Urban75 Home About Offline BrixtonBuzz Contact

Global financial system implosion begins

My dad warned me , when Labour won the election, that that bloody Harold Wilson was a dead cert Soviet agent, and that we'd all soon be clocking in to work at the local Gulag ! Dads eh !
 
One of the very last things my granddad said to me was that Nixon did some good things! Im sure he enjoyed the 1980s, liked Thatcher and bought all the freshly-privatised company shares to prove it.

The problem with this country crying about decline is it gets all mixed up with that long slow descent from global empire, a process which nations may never really get over when it comes to inflated opinions of themselves and giant chips on shoulders. Post-industrial decline is a strange enough thing to deal with, let alone when this other baggage gets chucked into the mix and so much progress continues to be made by science, industry, technology etc on the overall global scene.

So its probably not surprising that I found that article, despite its various interesting details, to be rather wanly in its overall tone. There are details which it may sometimes be useful to compare to developing nations, but to suggest that we are simply heading back towards that state is a load of old cobblers in my book. These sorts of articles also have a tendency to pretend that our manufacturing etc has collapsed to a greater extent than is really the case, and to conflate the present ownership of infrastructure and productive capacity by foreign players, multinationals etc with the actual geographical location of these assets.

I would also like to complain that such narratives may be used to suggest that many of the dire political & ownership choices that have been made in this country in recent decades were an utterly inevitable part of our journey of decline and fall down the global leader board, rather than also being driven by specific political agendas. Inevitably we have far less ability to dictate the direction of global politics than we once had, but we are hardly the only country that has lost a lot of wiggle room since the last time the world was reshaped dramatically through war. And it is rather hard to say what will happen next time the world undergoes a shocking reconfiguration, but its certainly possible to imagine that certain aspects of our decline can be reversed due to the removal of various constraints ( & the likely introduction of others).

My point could also be made by focussing on what we are using to measure decline. Crying about being reduced to the state of a developing nation, without seeing child mortality of life expectancy rates that are comparable, sickens me on a number of levels.
 

I don't think the book will say the UK will become a third world country on every measure, just that its economies will become comparable in the way they function, systematically/structurally.

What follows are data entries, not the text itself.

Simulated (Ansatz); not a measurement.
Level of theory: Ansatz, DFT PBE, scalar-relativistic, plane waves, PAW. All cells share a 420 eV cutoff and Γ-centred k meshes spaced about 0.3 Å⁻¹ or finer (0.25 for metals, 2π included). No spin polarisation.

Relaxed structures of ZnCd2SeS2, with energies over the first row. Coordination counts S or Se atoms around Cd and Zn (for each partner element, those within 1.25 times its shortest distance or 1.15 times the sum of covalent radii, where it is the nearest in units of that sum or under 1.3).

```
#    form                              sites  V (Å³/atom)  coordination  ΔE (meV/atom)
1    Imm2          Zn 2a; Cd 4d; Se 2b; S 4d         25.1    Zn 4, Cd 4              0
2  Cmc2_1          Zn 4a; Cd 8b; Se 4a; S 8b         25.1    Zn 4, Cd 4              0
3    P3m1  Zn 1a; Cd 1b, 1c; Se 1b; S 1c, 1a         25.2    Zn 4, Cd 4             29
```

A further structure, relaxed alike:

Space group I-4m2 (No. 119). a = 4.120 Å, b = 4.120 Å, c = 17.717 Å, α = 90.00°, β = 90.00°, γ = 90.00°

On the plus side, as the Eurozone collapses and the financial services or whatever they call themselves fall out of favour/profit, money from manufacturing (whats left of it) leaves the country, and the 'Third World' model kicks in, it does make the possibility of other 'Third World' solutions more appealing to the population at large aka nationalisation and other collectivist approaches
 
Mind you, one of my brothers-in-law was convinced that even Tony Blair was communist ! Mind you he is nowadays a quite crazed UKIP supporter. Of course it COULD be that comrades Blair and Brown, in cynically overseeing the crazy unregulated housing, banking, and general debt frenzy of the NULabour years... obvious to all (...er... now) that it was going to collapse like a house of cards into a new capitalist crisis ... were in fact , all along, deep cover soviet sleeper agents, tasked with the revenge destruction of the western capitalist system.. as the last instruction received from their redundant KGB case officers..... (before they ... er... transformed themselves into the new Russian capitalist elite.... hmmm.. have to figure that one out.......)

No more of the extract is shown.